It’s hard to believe in something you can’t exactly see, isn’t it? The popular saying “you have to see it to believe it” is burned into our psyches. For the non-Christian one of the greatest obstacles to trusting in Christ is that salvation comes by faith, not by sight. For the Christian, living in light of this reality is often just as hard. When life is going well it might be relatively easy to trust in God’s promises for you. You want for nothing. The sun is shining. Everything seems to be going your way. But what about when things aren’t going the way you hoped? What do you hope in then?

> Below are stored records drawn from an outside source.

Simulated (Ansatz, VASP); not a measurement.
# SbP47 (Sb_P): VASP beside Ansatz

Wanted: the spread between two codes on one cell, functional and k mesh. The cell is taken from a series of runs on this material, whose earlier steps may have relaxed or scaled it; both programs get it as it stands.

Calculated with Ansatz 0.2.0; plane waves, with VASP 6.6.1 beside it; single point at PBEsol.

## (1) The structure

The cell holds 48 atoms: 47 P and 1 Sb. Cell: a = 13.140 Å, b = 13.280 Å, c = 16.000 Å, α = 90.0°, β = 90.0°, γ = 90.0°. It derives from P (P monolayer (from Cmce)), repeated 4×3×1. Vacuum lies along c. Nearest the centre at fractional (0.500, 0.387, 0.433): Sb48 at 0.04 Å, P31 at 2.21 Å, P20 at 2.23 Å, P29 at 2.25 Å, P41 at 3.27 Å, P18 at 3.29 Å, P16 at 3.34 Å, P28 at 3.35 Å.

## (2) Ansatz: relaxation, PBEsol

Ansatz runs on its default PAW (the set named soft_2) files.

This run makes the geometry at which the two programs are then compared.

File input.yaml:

Mark Dever, in his book The Message of the New Testament, says “If you try to live by what is seen, you will crash and burn as a Christian. Rather, then we fix our eyes ‘on what is unseen. For what is seen is temporary, but what is unseen is eternal’”
He goes on to ask at the end of his chapter on 2 Corinthians, “Pick some trial you presently face: What would living by sight look like in response to that trial? What would living by faith look like? How will you do the one and not the other?”
This question has been with me since I read it this weekend. I’ve talked about wrestling through 2 Corinthians 4:17-18 before, but this question made me dig even deeper into what it means to walk through a trial by faith.
Walking by faith, and not by sight, is a constant, lifelong battle. We will always face trials as Christians. Sure, there will be seasons of great joy and plenty. But most often it is the trials that God uses to chisel us and make us more like him; and just because the outcome at the end of the trial is glorious, doesn’t mean the process of getting there is pleasant. So it’s a battle. We fight to have eyes of faith that cause us to catch a small glimpse of the promises of God being fulfilled in our circumstance.
Right after our miscarriage I had a lot of hope for what God would do in our lives in the midst of our loss. I was overcome with sorrow over losing our baby, but I think God was especially kind to give me sweet fellowship with him in that intense season of grief. What began as hopeful expectancy about getting pregnant again has now turned into wondering what God is trying to do in our lives through this. Each passing month brings the sting of loss and the sting of longing to the surface in greater degrees. The temptation to live by sight is ever present in these moments. For me, living by sight would mean believing that God really isn’t hearing our prayers. Living by sight looks like questioning God’s goodness in all of it. What I “see” is another negative pregnancy test. What I “see” is a feeling that this will never work out like I want it to. What I “see” is that God doesn’t seem to be answering my prayers.
Oh, but he is.
Every once in a while he provides a little glimpse into what he is doing in our fragile lives. In those moments, no matter how small, I’m given fuel to keep going in this race. But a lot of times I’m left wondering how long he will keep us in limbo. It’s in those moments where I wrestle with living by faith. All I can see is the “seen” of our infertility. I imagine that is how Abraham felt when he waited and waited and waited for God to give Sarah and him a child. So what does it look like to live by faith in trying circumstances? God is so kind to gives us an example of what living by faith looks like in his word:
“He did not weaken in faith when he considered his own body, which was as good as dead (since he was about a hundred years old), or when he considered the barrenness of Sarah’s womb. No distrust made him waver concerning the promise of God, but he grew strong in his faith as he gave glory to God, fully convinced that God was able to do what he had promised. That is why his faith was ‘counted to him as righteousness.’”—Romans 4:19-22
Faith is believing that God will do what he says. Does this mean that my infertility will go away, or that your trial will end for you? No, it does not. But it means something much more glorious.
Hebrews 12:2 says:
“Looking to Jesus, the founder and perfecter of our faith, who for the joy that was set before him endured the cross, despising the shame, and is seated at the right hand of the throne of God.”
This verse comes after the amazing faith chapter of Hebrews 11. Each of the believers mentioned in that passage were commended for their faith, but they also didn’t receive what was promised in their lifetimes (11:39-40). Many waited their entire lives for God’s promises to be fulfilled, and died with that unmet longing. For us, living by faith in this life looks like living by faith in Hebrews. We look to Jesus, who gave us eyes to have faith and will perfect it until the day that this faith becomes sight.
Living by faith does not mean that we will get all of our earthly longings fulfilled. But there will come a day where our faith will be made sight. We will “see” perfectly one day—and more importantly, we will see the Promised One, the One who authored our faith and gives us grace to trust him while we wait.